Video: Least Squares Regression Line | Nagwa Video: Least Squares Regression Line | Nagwa

# Video: Least Squares Regression Line

In this video, we will learn how to find and use the least squares regression line equation.

17:14

### Video Transcript

In this video, we’re gonna look at the least squares regression method of finding the equation of a line of best fit through points on a scatter plot. We’ll also talk a little bit about the theory behind the method and how to use and interpret the regression equation when you worked out what it is. Let’s look at an example of a situation where you might want to calculate the equation of the least squares regression line.

Some students did an experiment in which they hung objects of various masses from a spring. And they measured the length of the spring in each case. Find the equation of the least squares regression line. Well we can see, for example, when they hung a mass of ten kilograms from the spring, it had a length of twelve centimetres. When they hung twenty kilograms, it was sixteen centimetres and so on. So this is bivariate data. There are two variables: mass and length. And each pair of pieces of data relates to a specific event. So placing a mass of twenty kilograms on the spring extends it to a length of sixteen centimetres.
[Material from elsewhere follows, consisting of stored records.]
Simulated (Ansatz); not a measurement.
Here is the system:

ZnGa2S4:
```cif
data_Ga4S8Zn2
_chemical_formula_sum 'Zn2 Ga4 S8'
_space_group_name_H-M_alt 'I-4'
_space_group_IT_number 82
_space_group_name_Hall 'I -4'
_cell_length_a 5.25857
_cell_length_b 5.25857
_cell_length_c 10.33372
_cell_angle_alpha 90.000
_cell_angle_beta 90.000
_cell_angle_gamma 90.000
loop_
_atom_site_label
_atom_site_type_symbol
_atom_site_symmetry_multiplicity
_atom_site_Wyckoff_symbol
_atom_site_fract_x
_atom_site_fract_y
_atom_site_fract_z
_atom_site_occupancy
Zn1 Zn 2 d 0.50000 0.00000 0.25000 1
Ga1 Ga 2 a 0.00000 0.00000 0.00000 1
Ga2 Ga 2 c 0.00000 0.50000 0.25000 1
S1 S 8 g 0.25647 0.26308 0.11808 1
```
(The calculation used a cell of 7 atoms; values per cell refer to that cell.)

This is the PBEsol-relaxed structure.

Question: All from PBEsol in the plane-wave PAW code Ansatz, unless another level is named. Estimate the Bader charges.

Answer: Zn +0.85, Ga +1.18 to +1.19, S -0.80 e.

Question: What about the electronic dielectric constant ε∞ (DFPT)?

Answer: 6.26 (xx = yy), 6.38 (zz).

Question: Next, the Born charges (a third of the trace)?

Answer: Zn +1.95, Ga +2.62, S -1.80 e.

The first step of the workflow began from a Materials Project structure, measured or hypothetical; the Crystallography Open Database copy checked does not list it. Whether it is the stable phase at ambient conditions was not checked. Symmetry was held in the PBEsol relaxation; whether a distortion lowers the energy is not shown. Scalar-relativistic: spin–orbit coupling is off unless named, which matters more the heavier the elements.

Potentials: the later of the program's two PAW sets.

Now the first thing that we need to think about is which is the dependent variable. And which is the independent variable. Now the independent variable is the one that you’d normally control or change. And it causes changes in the value of the other variable, the dependent variable. So the dependent variable depends on the value of the other variable. Now we’re choosing which masses to put on the spring. And that’s causing the change in the length of the spring. So length is the dependent variable. And the mass is the independent variable. Now we tend to call the independent variable 𝑥 and the dependent variable 𝑦. So let’s add those letters to our table.

Now we can plot these points on a scatter plot. And it looks like we’ve got very strong positive correlation between the two variables. In fact, when you calculate the Pearson’s product moment correlation coefficient, it comes out to be 0.99 to two decimal places. So yep, indeed that is very strong positive correlation. So how do we go about drawing a suitable line of best fit? Well we could just try laying down our ruler in various positions until it looks like the points are generally as close as they can be to the line. Then we can read off a couple of pairs of coordinates from the line and work out its equation. However, luckily there’s a more methodical and consistent way of going about it. Calculating the equation of the least squares regression line. And the way this works is to specify a line which minimizes the sum of the squares of the residuals of each of the points.

So, for example, if we call that point one, this distance here, this vertical distance between the point and the line, is called the residual. So if the equation of our line of best fit was 𝑦 equals 𝑎 plus 𝑏𝑥, we could plug 𝑥-coordinates in there and make predictions about what the corresponding 𝑦-coordinates would be. So the residuals of each point are the difference between that prediction of our estimate and the actual values that we observed when we did the experiment. So for these points here, our estimates were under estimates of the actual values. And for these points here, our estimates were overestimates of the actual values that we observed. So we could think of some of the residuals as being positive and some of the residuals as being negative.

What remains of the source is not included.